Hi Chris,
At 04:28 PM 4/30/2010, Chris Newman wrote:
I've been dealing with client certificate authentication lately and realized we have an interoperability problem with our standards. For SMTP submission, when an end-user wishes to authenticate using a client certificate, the protocol sequence to do so is unclear.

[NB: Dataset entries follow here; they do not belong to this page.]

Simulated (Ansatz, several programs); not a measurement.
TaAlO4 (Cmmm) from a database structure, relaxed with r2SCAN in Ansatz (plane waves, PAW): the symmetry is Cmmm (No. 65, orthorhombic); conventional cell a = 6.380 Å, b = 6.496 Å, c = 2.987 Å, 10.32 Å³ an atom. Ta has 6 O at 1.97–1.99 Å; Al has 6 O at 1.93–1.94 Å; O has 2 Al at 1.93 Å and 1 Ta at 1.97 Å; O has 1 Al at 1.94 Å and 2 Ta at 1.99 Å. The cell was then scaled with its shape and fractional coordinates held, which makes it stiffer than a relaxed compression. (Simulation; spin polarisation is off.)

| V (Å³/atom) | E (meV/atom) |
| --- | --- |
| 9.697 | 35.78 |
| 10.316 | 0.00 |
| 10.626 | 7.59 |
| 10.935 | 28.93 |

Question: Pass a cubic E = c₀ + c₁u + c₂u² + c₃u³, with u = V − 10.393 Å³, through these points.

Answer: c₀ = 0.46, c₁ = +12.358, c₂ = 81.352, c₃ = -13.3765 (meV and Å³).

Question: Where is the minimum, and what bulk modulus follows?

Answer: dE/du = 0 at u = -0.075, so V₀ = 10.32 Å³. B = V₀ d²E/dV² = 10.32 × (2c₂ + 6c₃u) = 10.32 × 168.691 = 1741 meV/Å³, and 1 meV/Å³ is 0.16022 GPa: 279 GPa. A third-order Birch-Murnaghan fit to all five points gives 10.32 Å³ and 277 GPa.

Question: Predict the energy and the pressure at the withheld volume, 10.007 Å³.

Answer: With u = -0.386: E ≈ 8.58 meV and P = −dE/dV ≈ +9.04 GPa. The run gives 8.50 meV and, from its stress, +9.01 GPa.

This sequence works assuming the server enables SASL EXTERNAL and the client implements it (not true of all deployed software):

====
C: EHLO ...
S: ...
C: STARTTLS
S: 220 2.5.0 Go ahead with TLS negotiation.
<negotiate TLS with client certificate>
C: EHLO ...
S: ...
S: 250-AUTH EXTERNAL ...
S: ...
C: AUTH EXTERNAL =
S: 235 2.7.0 EXTERNAL authentication successful.
C: MAIL FROM:<[email protected]>
C: RCPT TO:<[email protected]>
<relay is allowed>
====

This sequence of commands may or may not work but RFC 4409 section 4.3 can be interpreted to permit it assuming a client certificate via TLS counts as "independently established authentication":

====
C: EHLO ...
S: ...
C: STARTTLS
S: 220 2.5.0 Go ahead with TLS negotiation.
<negotiate TLS with client certificate>
C: EHLO ...
S: ...
C: MAIL FROM:<[email protected]>
C: RCPT TO:<[email protected]>
<relay may or may not be allowed>
====

An SMTP submission client that implements only the latter will not interoperate with an SMTP submission server that implements only the former (and possibly vice versa if the client is unwilling to "just try it" when AUTH EXTERNAL isn't there). One of these two cases must be interpreted or declared not valid by the standards to resolve the interoperability problem.

Section 3.3 of RFC 4409 discusses about authorized submissions. The user may be authenticated using several methods.

Option 1: relevant to YAM -- Clarify 4409 section 4.3 to state that providing client authentication during TLS does not constitute "independently established authentication" because there is no indication in the TLS layer whether that authentication was deemed acceptable for SMTP submission authentication. Perhaps note as an informational reference that "AUTH EXTERNAL" can be used to determine the validity for that purpose.

SMTP AUTH is a MUST according to Section 4.3 but other types of authentication are allowed. Section 4.1 of RFC 3207 mentions authentication. In the above example there has been some level of authentication. Option 1 gets into what constitutes authentication and it's not a good idea to get into a discussion about it in RFC 4409.

Option 2: Incompatible change to RFC 3207 (SMTP STARTTLS) when an SMTP client provides a client certificate the server deems valid for authentication purposes, the server MUST enable the SASL EXTERNAL mechanism (advertising it in EHLO and allowing it in AUTH). If the client issues "MAIL FROM" without issuing an AUTH command in this situation, the server MUST behave as if an implicit "AUTH EXTERNAL =" was issued by the client.

Pros: Doesn't break any clients. Cons: Some previously complaint SMTP STARTTLS server implementations are declared incompliant (including the shipping product from my company ;-).

The better place to add that is in a RFC about AUTH EXTERNAL. Don't break existing implementations unless you really have to. :-)

Option 3: Incompatible change to RFC 3207 (SMTP STARTTLS) to declare that client authentication provided via STARTTLS is not considered valid authentication at the SMTP layer until the client issues an "AUTH EXTERNAL" command.

Pros: Consistent with IMAP+STARTTLS and POP+STARTTLS. Cons: Some previously compliant SMTP STARTTLS client and server implementations are declared incompliant.

Section 4.3 of RFC 3207 mentions that:

  "In fact, since the submission port is by definition not a publicly
   referenced SMTP server, the STARTTLS extension can be particularly
   useful by providing security and authentication for this service."

To summarize, the question is where to solve the problem. I don't think that should be done in RFC 4409.